The recession’s impact on marketing is permanent

With the announcement that both the French and German economies have contracted in the past quarter and the Bank of England has halved its predictions for wage rises in the UK, it is pertinent to reflect on just how fragile the market is at present.

In the past couple of weeks, I have met with three agency heads, all of whom said that despite media reports telling us the UK has left the recession behind and is set for a bumper era, they are not seeing that in terms of increased marketing and advertising spend by clients, or increased agency revenues.

That is true for my brand as well. After several lean years, our focus for this coming period is on growth. However, that has not, alas, manifested itself in bags of cash to invest in marketing, and, if anything, it has meant even greater scrutiny on what we are spending to ensure that it is delivering an immediate return on investment. I fear it could be quite some time before the business is ready to take long-term bets in terms of underlying brand investment.

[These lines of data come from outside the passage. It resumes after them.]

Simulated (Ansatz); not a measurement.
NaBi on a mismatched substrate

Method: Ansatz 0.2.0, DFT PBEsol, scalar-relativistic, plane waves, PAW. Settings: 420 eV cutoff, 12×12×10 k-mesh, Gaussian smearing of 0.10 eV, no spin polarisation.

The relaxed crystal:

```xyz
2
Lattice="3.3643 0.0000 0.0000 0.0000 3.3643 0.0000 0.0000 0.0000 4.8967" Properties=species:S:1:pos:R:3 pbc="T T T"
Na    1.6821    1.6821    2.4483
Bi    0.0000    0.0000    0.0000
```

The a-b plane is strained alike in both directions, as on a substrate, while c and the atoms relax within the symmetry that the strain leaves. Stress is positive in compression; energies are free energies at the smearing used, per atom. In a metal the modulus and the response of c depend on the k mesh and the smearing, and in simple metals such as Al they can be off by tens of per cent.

It also means that our world has changed irrevocably. The recession has altered the way brands portray themselves to customers, and it has materially affected the agency/client relationship, such that we will never go back to the model of six years ago. Customers want deals, but also quality – the rise of brands such as TK Maxx and Lidl is testament to that. And brands want more from agencies. During the lean years, brands either took work in-house, or simply learnt to exist without it. Agencies have to work much harder to demonstrate that they understand their clients and their markets, and bring genuine innovation and insight to all that they do, in a way that never existed before.

But I am optimistic. The economy will grow, unemployment will continue to fall, and a feelgood factor will return to the high street. But I do believe that we, as marketers, have to recognise that customers are much more demanding, and we have to work significantly harder to gain and retain their custom. Our agencies need to recognise that and help us get there.